Hubble Space Telescope

Astronauts aboard the shuttle Columbia had this dramatic view of the Hubble Space Telescope during the last servicing mission in March 2002. NASA administrator Sean O'Keefe's decision to cancel further visits to the observatory has angered astronomers and an influential US senator.

Courtesy NASA.

Astronomers and their supporters in Congress are beginning to fight back against NASA administrator Sean O'Keefe's surprising decision last Friday to cancel all further servicing missions to the Hubble Space Telescope. Citing concerns over the ability to fly the Space Shuttle safely to any destination other than the International Space Station, O'Keefe put the brakes on plans to perform maintenance and install two powerful new scientific instruments on Hubble in 2006, saying NASA would operate the telescope only until it becomes hobbled by a system failure, most likely in its pointing-control gyroscopes or its batteries (see "Hubble Gets the Heave-Ho").

As news of the cancellation spread among astronomers worldwide, anger began to set in about the way O'Keefe came to his decision — behind closed doors, using the same "top-down" management style that the Columbia Accident Investigation Board blamed in part for the loss of the shuttle Columbia last February. As frequent Hubble user Garth D. Illingworth (University of California, Santa Cruz) put it in an e-mail to Sky & Telescope, "A national icon should not be cut down without substantial public discussion."

Although O'Keefe presented the cancellation as a fait accompli, not everyone is treating it that way. Barbara A. Mikulski is the senior Democrat on the Senate subcommittee that controls NASA's purse strings, and Maryland, the state she represents, is home to both the NASA/Goddard Space Flight Center and the Space Telescope Science Institute. On January 21st she sent a letter to O'Keefe asking him to appoint an independent panel of outside experts to assess the risks, costs, and benefits of another Hubble servicing mission and to report its findings to Congress. "Given Hubble's extraordinary contributions to science, exploration and discovery and its value to the nation and the world," wrote Mikulski, "a decision to terminate the next servicing mission must not be made without a thorough, rigorous and comprehensive analysis." The American Astronomical Society's executive committee has voted to endorse Mikulski's letter. So far, O'Keefe has not responded.

Meanwhile, work continues to finish the two new instruments that were supposed to be installed on Hubble during the next shuttle visit. Some $160 million has already been spent on the Cosmic Origins Spectrograph (COS) and Wide Field Camera 3 (WFC3), and millions more on new gyros and batteries. Even as O'Keefe precluded further Hubble servicing missions, he asked astronomers to try to come up with a plan to use this equipment some other way. He specifically encouraged them to think about building a new, small space telescope that could be launched on an expendable rocket.

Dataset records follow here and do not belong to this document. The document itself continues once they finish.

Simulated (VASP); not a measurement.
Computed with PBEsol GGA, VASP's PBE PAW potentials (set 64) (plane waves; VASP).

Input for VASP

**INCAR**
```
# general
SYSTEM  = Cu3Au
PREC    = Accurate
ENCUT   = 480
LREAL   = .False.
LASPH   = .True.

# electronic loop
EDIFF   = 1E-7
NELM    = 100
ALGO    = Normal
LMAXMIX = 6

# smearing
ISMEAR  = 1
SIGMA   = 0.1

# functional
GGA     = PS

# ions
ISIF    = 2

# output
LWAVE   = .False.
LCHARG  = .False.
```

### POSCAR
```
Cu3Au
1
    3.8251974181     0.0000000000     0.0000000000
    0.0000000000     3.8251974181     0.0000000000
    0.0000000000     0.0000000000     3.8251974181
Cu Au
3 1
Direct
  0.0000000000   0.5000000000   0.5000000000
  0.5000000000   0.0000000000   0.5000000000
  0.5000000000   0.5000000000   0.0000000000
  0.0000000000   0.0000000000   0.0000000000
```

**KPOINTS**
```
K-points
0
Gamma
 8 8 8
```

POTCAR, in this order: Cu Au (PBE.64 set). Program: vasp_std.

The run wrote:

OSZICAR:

Frank Cepollina, manager of Hubble servicing at NASA/Goddard, has worked in the space program for 41 years and lived through the Apollo 1, Challenger, and Columbia tragedies. "In the spirit of exploration, we cannot allow ourselves to go into handwringing mode," he told Sky & Telescope. "We have to stay upbeat. We'll find a way to fly COS and WFC3 if the astronomers want to do it badly enough."